Google Glass Shows Brands Importance Of Targeted Info

Marketers wondering how their optimization efforts will pay off need only look at the small chunks of hyper-relevant targeted information that emphasize a movement toward semantic data. The data comes from Google's Knowledge Graph and semantic markup, Reva McEachern, global SEO supervisor at Resolution Media, explains.

"Marketers need to implement as many schema as possible by leveraging semantic data," she said. "If you have reviews or images of people on your Web site, identify and code them, because it's important to define each thing on the page. Google is trying to determine how to display those things on the cards."

Google Glass users don't see search engine results the way they would appear on a mobile device or a desktop. Cards with bits of information integrated into Google Now replace the search page. Each card shows one entry in a search result -- one result per card.

For instance, McEachern issues a voice command and creates a video in the moment. She pushes a video to Google+ or Facebook. If she chooses to make those videos public, someone searching for information will only find them if Google deems the content relevant based on historic searches, time of day, geographic location, and more.

The content provides answers rather than the traditional search queries seen today as a list of results, McEachern said. You do get search results on Glass, but they are different. Instead of getting a page, the platform serves cards. Each card is a result you click on to get to a Web site.

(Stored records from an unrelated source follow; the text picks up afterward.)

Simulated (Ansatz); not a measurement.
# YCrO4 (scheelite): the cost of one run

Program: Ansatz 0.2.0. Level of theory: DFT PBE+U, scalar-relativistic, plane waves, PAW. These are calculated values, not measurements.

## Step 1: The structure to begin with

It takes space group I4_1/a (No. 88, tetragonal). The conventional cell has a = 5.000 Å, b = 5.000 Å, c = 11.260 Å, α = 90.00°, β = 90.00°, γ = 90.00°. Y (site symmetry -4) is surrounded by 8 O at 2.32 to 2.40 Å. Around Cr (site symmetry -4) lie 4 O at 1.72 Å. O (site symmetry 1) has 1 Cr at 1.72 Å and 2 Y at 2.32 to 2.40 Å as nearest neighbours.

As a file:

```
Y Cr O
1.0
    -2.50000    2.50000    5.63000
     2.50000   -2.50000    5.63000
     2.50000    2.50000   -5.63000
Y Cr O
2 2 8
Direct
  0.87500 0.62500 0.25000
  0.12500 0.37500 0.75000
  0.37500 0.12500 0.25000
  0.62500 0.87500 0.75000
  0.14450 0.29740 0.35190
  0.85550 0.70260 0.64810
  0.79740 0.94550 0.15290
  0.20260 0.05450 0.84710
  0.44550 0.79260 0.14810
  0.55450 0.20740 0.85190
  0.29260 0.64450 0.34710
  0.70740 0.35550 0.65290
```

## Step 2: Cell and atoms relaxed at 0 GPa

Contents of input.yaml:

Internal search doesn't work correctly. Think of the cards as links. A click on the card may take the searcher to the YouTube video, but once on the site, the application doesn't allow the user to search within the site.

Google's technology categorizes the properties that marketers give to content and serves up the results one at a time on these small cards. The top-ranking results serves up on the first card. A swipe of the finger takes the searcher to the No. 2 search result on the next card.

A two-tap gesture with a finger on the side of the device zooms the content in or out on the page. If the device falls asleep, it doesn't just wake up and continue on the last active page. The user must start the search discovery process again. McEachern said consumers using Glass will have to come back to the search results each time.

While there are not paid-search ads that consumers might see down the right rail of a search page, clicking through to a publisher's site from the cards serves editorial content and ads. Perhaps in later versions, marketers might see paid image ads similar to Google Shopping on the information cards, which could explain Google's obsession to make information in ads the answer to search queries.